'Ring of Fire' Solar Eclipse And Summer Solstice Will Take Place On June 21 | Here's How You Can Watch The Eclipse

'Ring of Fire' Solar Eclipse And Summer Solstice Will Take Place On June 21 | Here's How You Can Watch The Eclipse

The annular solar eclipse is a kind of partial solar eclipse where the moon is farthest away from the Earth.

Skygazers will get a chance to see something rare this Sunday, on June 21, as an annular solar eclipse will be gracing our skies. A characteristic "ring of fire" will be visible, instead of the sun, as the moon will be passing between the Earth and the sun. It won't be close enough to our planet to completely obscure the sun's light. This solar eclipse occurs every year or two, and it can only be seen from a narrow pathway across the planet, according to the Guardian

This solar eclipse is also going to coincide with the summer solstice, the longest day of the year in the northern hemisphere. This takes place when Earth's north pole is tilted directly toward the sun. If you are an enthusiast and want to be able to see this eclipse, you will be in luck if you are in west Africa, the Arabian peninsula, India, and southern China.

This is also going to be the shortest and deepest annular solar eclipse of 2020, as per Travel + Leisure. It takes place when the moon is furthest away from Earth on its elliptical orbit. To ensure that your eyes are safe, wear Solar eclipse glasses to avoid the threat of blindness. It can be quite dangerous to see it without being prepared.

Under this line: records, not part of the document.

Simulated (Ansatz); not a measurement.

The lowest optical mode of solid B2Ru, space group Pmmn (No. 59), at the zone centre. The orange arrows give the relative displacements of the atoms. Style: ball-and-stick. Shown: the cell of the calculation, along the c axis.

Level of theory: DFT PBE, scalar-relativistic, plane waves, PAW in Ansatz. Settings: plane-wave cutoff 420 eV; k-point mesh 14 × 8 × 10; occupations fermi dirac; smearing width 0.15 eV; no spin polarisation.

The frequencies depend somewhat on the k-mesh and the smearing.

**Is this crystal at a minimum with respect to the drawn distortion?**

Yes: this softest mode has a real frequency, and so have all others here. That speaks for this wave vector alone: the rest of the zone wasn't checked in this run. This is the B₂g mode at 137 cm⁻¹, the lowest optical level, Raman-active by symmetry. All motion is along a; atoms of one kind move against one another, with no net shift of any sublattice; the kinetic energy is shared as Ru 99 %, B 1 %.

The entire sequence of the 2019 annular solar eclipse from start to finish | Source: Getty Images | Photo by Goh Keng Cheong

The moment the dramatic "ring of fire" becomes visible will be at the time of maximum eclipse. It will take place at 2:40 a.m. EDT (0640 GMT) Sunday, June 21, when the moon crosses into the center of the sphere of the sun, from Earth's perspective. It begins at 11:45 p.m. EDT Saturday, June 20 (0345 GMT Sunday) and ends at 5:34 a.m. EDT (1034 GMT) June 20, according to NASA. The eclipse is also set to happen a few hours after the moon enters the "new moon" phase. 

"The annular eclipse is visible from about 2% of the Earth’s surface," Florent Delefie, an astronomer and the Paris Observatory, told the Guardian. "It’s a bit like switching from a 500-watt to a 30-watt light bulb."

Being able to see it is also a matter of weather. "Good weather is the key to successful eclipse viewing," said the astrophysicist Fred Espenak. "Better to see a shorter eclipse from clear sky than a longer eclipse under clouds."

Source: Getty Images | Photo by NASA

The annular solar eclipse will be visible in these countries at sunrise: the Republic of the Congo and the Democratic Republic of the Congo, then as a higher-in-the-sky spectacle in South Sudan, Ethiopia, Eritrea, Yemen, Oman, Pakistan, India, Tibet, China, and Taiwan. You can watch it online here.

It is also going to bring an energy shift as we delve deeper into ourselves during this period. Eclipses are considered to be catalysts of change, so if you are experiencing multiple emotions right about now, don't get scared by it. This is just going to help us prepare for the greater changes ahead, as per Universal Life Tools. The effects of this shift might be felt within us for a long time to come. 

You could experience a stronger pull towards spending some quality time with yourself. It is time for self-care and to rejoice and acknowledge yourself completely. You might find yourself wanting to spend more time at home and with your family. Either others will be making efforts to take care of you or you would be going the extra mile for your loved ones.

It's a beautiful time to just let the heart open and be vulnerable. You will feel accepted by the people who love you. 

Source: Getty Images | Photo by Getty Images

This is not the only solar eclipse this year but we will have to wait for another six months for the next one. It will take place over South America on December 14 but because the moon will be a bit closer to Earth it will be a complete solar eclipse. The moon will take less than 100 minutes to move across the continent.